Multicolored lights are one of the iconic and ubiquitous manifestations of the end of year holidays. They also conjure festive memories of my childhood, albeit with one major exception. That rather less than pleasant memory involved much consternation, veiled (and not so veiled) mutterings and ritual questioning of all things derived from Maxwell and Edison.
I speak, without hesitation or ambiguity, regarding the curse (sometimes literal) of serially wired holiday lights. My father and mother kept a healthy supply of spare bulbs for laborious and sequential replacement and testing whenever a single bulb failed, and a strand of thirty bulbs went dark. I still remember my excitement and delight when we first purchased strands with parallel circuit wiring. What a difference it made, when a bulb failure dimmed only one light, rather than an entire strand. As a child, I quickly gained a visceral appreciation for Kirchhoff's laws, long before I ever knew the name Gustav Kirchhoff.
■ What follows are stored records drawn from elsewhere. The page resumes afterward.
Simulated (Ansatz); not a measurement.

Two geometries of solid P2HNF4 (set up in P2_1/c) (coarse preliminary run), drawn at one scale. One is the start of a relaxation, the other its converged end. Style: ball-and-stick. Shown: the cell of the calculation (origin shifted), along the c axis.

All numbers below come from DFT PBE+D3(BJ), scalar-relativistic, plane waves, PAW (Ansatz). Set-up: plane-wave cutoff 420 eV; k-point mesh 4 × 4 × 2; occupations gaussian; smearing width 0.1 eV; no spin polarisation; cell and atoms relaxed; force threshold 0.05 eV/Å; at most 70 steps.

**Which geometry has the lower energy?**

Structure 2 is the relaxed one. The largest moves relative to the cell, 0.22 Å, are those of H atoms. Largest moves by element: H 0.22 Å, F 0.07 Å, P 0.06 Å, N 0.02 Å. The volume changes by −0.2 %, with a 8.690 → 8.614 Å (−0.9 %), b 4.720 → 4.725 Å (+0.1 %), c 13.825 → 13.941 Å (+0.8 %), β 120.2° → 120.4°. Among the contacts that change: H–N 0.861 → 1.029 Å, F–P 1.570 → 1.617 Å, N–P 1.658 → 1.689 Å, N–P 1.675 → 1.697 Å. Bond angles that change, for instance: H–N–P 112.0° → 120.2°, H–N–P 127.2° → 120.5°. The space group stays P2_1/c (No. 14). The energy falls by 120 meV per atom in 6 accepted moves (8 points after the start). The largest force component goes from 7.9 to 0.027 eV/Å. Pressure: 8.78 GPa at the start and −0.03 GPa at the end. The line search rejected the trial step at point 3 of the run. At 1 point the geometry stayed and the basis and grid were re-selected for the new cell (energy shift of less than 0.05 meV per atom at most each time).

If there is an Aesop-like moral in this tale from my childhood, it relates to systemic design for resilience rather than component resilience alone. Parallel circuit resilience trumps serial circuit resilience, and the extra cost is repaid in greater systemic reliability. Alas, I fear we have not learned this lesson in parallel computer system design and parallel programming models and applications.
The standard domain decomposition models commonly used to solve the partial differential equations that underlie so much of computational science and that are embodied in parallel MPI implementations of the solvers, implicitly presume that all of the parallel processes (tasks) and the supporting hardware operate without error or failure. Periodic checkpointing is our primary concession to failure and the vagaries of job scheduling.
This is analogous to trusting that the series circuit holiday lights will not fail until we turn them off each evening. It can be effective for small numbers of lights (processes) but increasingly problematic for larger systems. All this suggests we need to rethink our models of hardware and software resilience, and embrace redundancy as the necessary cost of systemic reliability, particularly in the trans-petascale and exascale regimes. It may also mean that we can never use all of the hardware for non-redundant computation. After all, would one rather fail quickly at exascale rates or compute reliably at sustained trans-petascale rates?
Changing the Game
Cloud services now operate on the largest computing systems we have ever built on this planet, with service reliability expectations far higher than what we demand from scientific applications. Thus, I also believe there are lessons from cloud computing that are potentially applicable to computational science applications. Arguably the most important is exploring how to exploit eventual consistency rather than sequential consistency.
To understand this potential shift in perspective, I heartily recommend Werner Vogels' analysis of the power of eventual consistency for large-scale web services at Amazon. Eric Brewer's thoughts on the CAP theorem, drawn from his Inktomi experiences, have also shaped theoretical and empirical assessments of large-scale system reliability. For those not familiar with the CAP theorem, it postulates that one can choose any two of Consistency, Availability or Partition tolerance. More generally, it offers a framework to reason about conflicting objectives.
Lest everyone shudder in numerical and scientific horror at this prospect, remember that parallel, numerical applications are themselves samples drawn from the space of "possible answers." They are not "the answer," and they may not even be an unbiased sample. (See On Getting the "Right" Answer.) Are these weak consistency approaches transferrable to scientific applications? I do not know. I am only sure that we need to find out – quickly. If successful, this would be a profound change, with deep implications for computational science algorithms, software and application reliability.